Every now and then, someone makes a speech that inspires as much as it
empowers. After I read Paul Hawkens’ Speech I knew I had to share it.


You are Brilliant, and the Earth is Hiring

The Unforgettable Commencement Address to the Class of 2009, University
of Portland, by Paul Hawken

When I was invited to give this speech, I was asked if I could give a
simple short talk that was “direct, naked, taut, honest, passionate,
lean, shivering, startling, and graceful.” No pressure there.

Let’s begin with the startling part. Class of 2009: you are going to
have to figure out what it means to be a human being on earth at a time
when every living system is declining, and the rate of decline is
accelerating. Kind of a mind-boggling situation… but not one
peer-reviewed paper published in the last thirty years can refute that

Basically, civilization needs a new operating system, you are the
programmers, and we need it within a few decades.

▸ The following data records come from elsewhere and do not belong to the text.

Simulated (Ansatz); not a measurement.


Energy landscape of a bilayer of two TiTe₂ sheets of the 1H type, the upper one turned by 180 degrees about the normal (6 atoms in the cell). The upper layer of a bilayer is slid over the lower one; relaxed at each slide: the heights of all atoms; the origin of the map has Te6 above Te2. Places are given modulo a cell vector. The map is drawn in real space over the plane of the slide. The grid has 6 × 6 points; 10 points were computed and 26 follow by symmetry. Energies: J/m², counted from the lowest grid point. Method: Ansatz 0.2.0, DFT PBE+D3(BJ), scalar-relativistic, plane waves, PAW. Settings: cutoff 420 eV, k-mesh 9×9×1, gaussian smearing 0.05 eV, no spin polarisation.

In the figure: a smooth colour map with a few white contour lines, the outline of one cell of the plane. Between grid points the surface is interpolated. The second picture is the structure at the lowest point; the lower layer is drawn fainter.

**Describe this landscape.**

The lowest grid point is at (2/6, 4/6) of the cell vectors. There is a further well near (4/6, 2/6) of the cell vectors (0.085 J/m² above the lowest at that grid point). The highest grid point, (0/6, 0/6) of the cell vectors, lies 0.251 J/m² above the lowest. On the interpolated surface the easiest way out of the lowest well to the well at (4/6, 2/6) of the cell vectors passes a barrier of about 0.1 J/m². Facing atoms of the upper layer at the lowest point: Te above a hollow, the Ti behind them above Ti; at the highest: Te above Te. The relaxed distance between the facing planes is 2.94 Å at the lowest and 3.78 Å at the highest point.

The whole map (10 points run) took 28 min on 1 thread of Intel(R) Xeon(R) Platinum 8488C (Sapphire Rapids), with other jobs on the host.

This planet came with a set of instructions, but we seem to have
misplaced them. Important rules like don’t poison the water, soil, or
air, don’t let the earth get overcrowded, and don’t touch the
thermostat have been broken. Buckminster Fuller said that spaceship
earth was so ingeniously designed that no one has a clue that we are on
one, flying through the universe at a million miles per hour, with no
need for seatbelts, lots of room in coach, and really good food — but
all that is changing.

There is invisible writing on the back of the diploma you will receive,
and in case you didn’t bring lemon juice to decode it, I can tell you
what it says: You are Brilliant, and the Earth is Hiring. The earth
couldn’t afford to send recruiters or limos to your school. It sent you
rain, sunsets, ripe cherries, night blooming jasmine, and that
unbelievably cute person you are dating. Take the hint. And here’s the
deal: Forget that this task of planet-saving is not possible in the
time required. Don’t be put off by people who know what is not
possible. Do what needs to be done, and check to see if it was
impossible only after you are done.

When asked if I am pessimistic or optimistic about the future, my
answer is always the same: If you look at the science about what is
happening on earth and aren’t pessimistic, you don’t understand the
data. But if you meet the people who are working to restore this earth
and the lives of the poor, and you aren’t optimistic, you haven’t got a
pulse. What I see everywhere in the world are ordinary people willing
to confront despair, power, and incalculable odds in order to restore
some semblance of grace, justice, and beauty to this world. The poet
Adrienne Rich wrote, “So much has been destroyed I have cast my lot
with those who, age after age, perversely, with no extraordinary power,
reconstitute the world.”

There could be no better description. Humanity is coalescing. It is
reconstituting the world, and the action is taking place in
schoolrooms, farms, jungles, villages, campuses, companies, refuge
camps, deserts, fisheries, and slums.

You join a multitude of caring people. No one knows how many groups and
organizations are working on the most salient issues of our day:
climate change, poverty, deforestation, peace, water, hunger,
conservation, human rights, and more.

This is the largest movement the world has ever seen. Rather than
control, it seeks connection. Rather than dominance, it strives to
disperse concentrations of power. Like Mercy Corps, it works behind the
scenes and gets the job done.

Large as it is, no one knows the true size of this movement.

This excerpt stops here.